King County House Data: How Does Location Affect House Prices?

Posted by Esra Guzel on March 22, 2020

King County house dataset contains house data which are sold during 2014 and 2015 at King County. As a part of my project I had a chance to explore and work on this dataset. ‘How Does Location Affect House Prices?’ is asked to explore which part of the county is most expensive , how location affect house prices. If there is enough correlation between house price and location data, location data can be used as a predictor for linear regression analysis.

To answer the question , first groupby() function is used to group zipcodes and average price calculated for each zipcode. The results are shown by a bar graph. During grouping the prices by zip codes, the mean () function is used instead of sum () to reach unbiased results.

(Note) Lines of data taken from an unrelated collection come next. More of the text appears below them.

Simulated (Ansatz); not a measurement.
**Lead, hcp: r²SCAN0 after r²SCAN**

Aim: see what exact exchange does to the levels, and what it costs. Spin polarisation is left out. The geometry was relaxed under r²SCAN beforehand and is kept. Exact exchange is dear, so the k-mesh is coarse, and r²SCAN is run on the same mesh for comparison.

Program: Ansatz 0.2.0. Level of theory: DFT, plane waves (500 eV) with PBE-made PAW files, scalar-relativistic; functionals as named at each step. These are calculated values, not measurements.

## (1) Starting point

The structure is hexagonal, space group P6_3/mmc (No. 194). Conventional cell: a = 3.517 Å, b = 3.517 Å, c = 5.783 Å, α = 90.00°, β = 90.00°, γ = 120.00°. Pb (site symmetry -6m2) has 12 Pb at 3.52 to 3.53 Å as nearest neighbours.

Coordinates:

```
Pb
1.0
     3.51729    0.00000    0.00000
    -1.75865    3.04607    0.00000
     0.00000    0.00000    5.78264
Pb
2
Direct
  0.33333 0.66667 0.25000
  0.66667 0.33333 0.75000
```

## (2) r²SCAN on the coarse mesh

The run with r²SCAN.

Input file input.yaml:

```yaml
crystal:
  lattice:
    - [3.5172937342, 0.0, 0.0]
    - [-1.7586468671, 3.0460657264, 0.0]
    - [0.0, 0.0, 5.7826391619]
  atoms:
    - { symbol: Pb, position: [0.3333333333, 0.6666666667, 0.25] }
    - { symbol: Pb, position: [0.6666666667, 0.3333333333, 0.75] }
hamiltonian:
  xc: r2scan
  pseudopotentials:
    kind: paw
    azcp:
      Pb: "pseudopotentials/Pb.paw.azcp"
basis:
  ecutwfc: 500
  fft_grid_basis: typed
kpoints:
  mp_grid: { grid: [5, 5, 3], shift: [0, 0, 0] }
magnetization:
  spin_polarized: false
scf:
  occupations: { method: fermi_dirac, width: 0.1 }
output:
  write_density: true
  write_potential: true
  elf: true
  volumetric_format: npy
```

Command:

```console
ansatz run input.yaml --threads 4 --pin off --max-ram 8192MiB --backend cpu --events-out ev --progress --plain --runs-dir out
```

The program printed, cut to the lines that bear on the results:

fig, ax = plt.subplots(figsize=(20,15))
df.groupby('zipcode')['price'].mean().plot.bar()
plt.show()

The top 5 zip codes by average price are 98039, 98004, 98040, 98112 and 98102.

To visualize the most expensive areas of King county, longitude and latitude data used with a scatter plot.

df.plot(kind="scatter", x="long", y="lat", figsize=(12, 10), c="price", 
             cmap="gist_heat_r", colorbar=True, sharex=False);
plt.show();

Here it can be observed that in general northern part of the county and the houses surrounding Lake Washington has higher prices.

To further analyze location’s effect on house prices an open source data ‘zipcode_king_county.geojson’ is loaded to work with folium. It is aimed to create a heatmap with Choropleth() function showing average price for each zip code.

import json
# Calculating each zipcodes price mean
df_geo = df.groupby('zipcode')[['price']].mean().reset_index()
# changing zipcode data type to string to make it compatible with geojson file
df_geo['zipcode'] = df_geo['zipcode'].astype(str)

# loading the data
king_county_geo = 'zipcode_king_county.geojson'
with open(king_county_geo, 'r') as j:
    geo_data = json.load(j)
    
# Filtering the zip codes that exists in our dataset 
geozips = []
for i in range(len(geo_data['features'])):
    if geo_data['features'][i]['properties']['ZCTA5CE10'] in list(df_geo['zipcode'].unique()):
        geozips.append(geo_data['features'][i])
        
# Creating a new geojson dictionary with the filtered zip codes
new_json = dict.fromkeys(['type','features'])
new_json['type'] = 'FeatureCollection'
new_json['features'] = geozips

# Write content of dictionary with filtered zip codes to a json file
with open("king_county_new_geodata.json", "w") as new_file:
    new_file.write(json.dumps(
        new_json,
        sort_keys=True,
        indent=4, separators=(',', ': '),
    )
                  )
# Import folium library for map 
import folium

# Defining a start point view of the map
king_county = 'king_county_new_geodata.json'
m = folium.Map(
    location=[47.36, -121.89],
    zoom_start=10,
    detect_retina=True,
    control_scale=False,
)

# Creating a Choropleth with the help of follium 
folium.Choropleth(
    geo_data=king_county_geo,
    name='choropleth',
    data=df_geo,
    columns=['zipcode', 'price'],
    key_on='feature.properties.ZCTA5CE10',
    fill_color='YlOrRd',
    fill_opacity=0.7,
    line_opacity=0.2,
    legend_name='Average price'
).add_to(m)
folium.LayerControl().add_to(m)

m

It is observed that the Bellevue, Seattle and Mercer Island have the highest average house prices. Let’s see whether the top 5 zip codes will match with the most expensive areas.

# Cerating a list of zipcodes, latitude and longitude belongong to the zipcodes
zipcode_list = [[47.6172, -122.230, 98039], [47.6312, -122.223, 98040], [47.5316, -122.233, 98040], [47.6440, -122.319, 98102], [47.6362, -122.302, 98112]]

for z in zipcode_list:
    lat = z[0]
    long = z[1]
    name = z[2]
    marker = folium.Marker(location=[lat, long], popup=name)
    marker.add_to(m)
m

As recognized from the above maps Northwest part of the county has higher average house prices than the rest. In additon, some zip codes average house price are remarkably high compared to the rest. It can be concluded that zipcodes can be effective predictors when performing Multiple Regression Analysis on KC house data.